Objectives – Inria DFKI ENGAGE Project

Objective 1: Our first objective is the creation of a scalable theoretic foundation and software
implementation for the concept of training from synthetic data for situations where data
availability is an issue. In this approach, training data for Neural Networks is generated using
possibly large-scale simulations based on parametric models. Following the concept consistently
leads to the idea of online-training: Rather than organizing the training process in epochs, data is
generated in a continuous stream during the training. Decisions on what data to generate are
made on-the-fly based on automated investigations of the training process. The main expected
outcomes are: (1) publications on the characterization of the parameter space using sensitivity
analysis and image-based metrics, (2) publications on novel algorithms for the sampling of the
parameters space, and (3) a scalable software infrastructure implementing the online-training
approach

Objective 2: Our second objective is to investigate various deployment strategies for complex AI
workflows (e.g., potentially combining online training, simulations and inference, all in parallel
and in real-time) on hybrid execution infrastructures (e.g., combining supercomputers and
cloud/fog/edge systems). This requires scalable and reliable experimentation tools. To this
purpose, we will propose methodologies and supporting tools enabling researchers to: (1)
describe in a representative way the application behavior, (2) reproduce it in a reliable, controlled
environment for extensive experiments, and (3) understand how the end-to-end performance of
applications is correlated to various algorithm-dependent or infrastructure-dependent factors.
The main expected outcomes are: (1) publications describing an experimental, reproducibility
oriented methodology and its validation in practice through novel insights it can enable, and (2)
an associated underlying software framework for experiment deployment, monitoring, and
execution at scale on various relevant scalable infrastructures.

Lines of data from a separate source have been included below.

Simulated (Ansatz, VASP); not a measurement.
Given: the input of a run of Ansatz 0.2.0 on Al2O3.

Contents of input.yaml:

Objective 3: Our objective in WP3 is to design a set of methodological and algorithmic tools for
memory management (both for training and inference) and for the efficient use of heterogeneous
computation resources (especially for inference). The goal is to combine the various techniques
developed by each of the teams (compilation and optimization of kernels, dynamic runtime
scheduling, offloading, re-materialization, model parallelism) in order to propose an efficient
overall solution. The question of the target framework (PyTorch, TensorFlow, Horovod) is still
open and the framework will be chosen according to the results obtained and according to the
opportunities and the constraints of the different existing frameworks. The main expected
outcomes are (1) publications on the proposed methodological and (2) suitable algorithmic tools.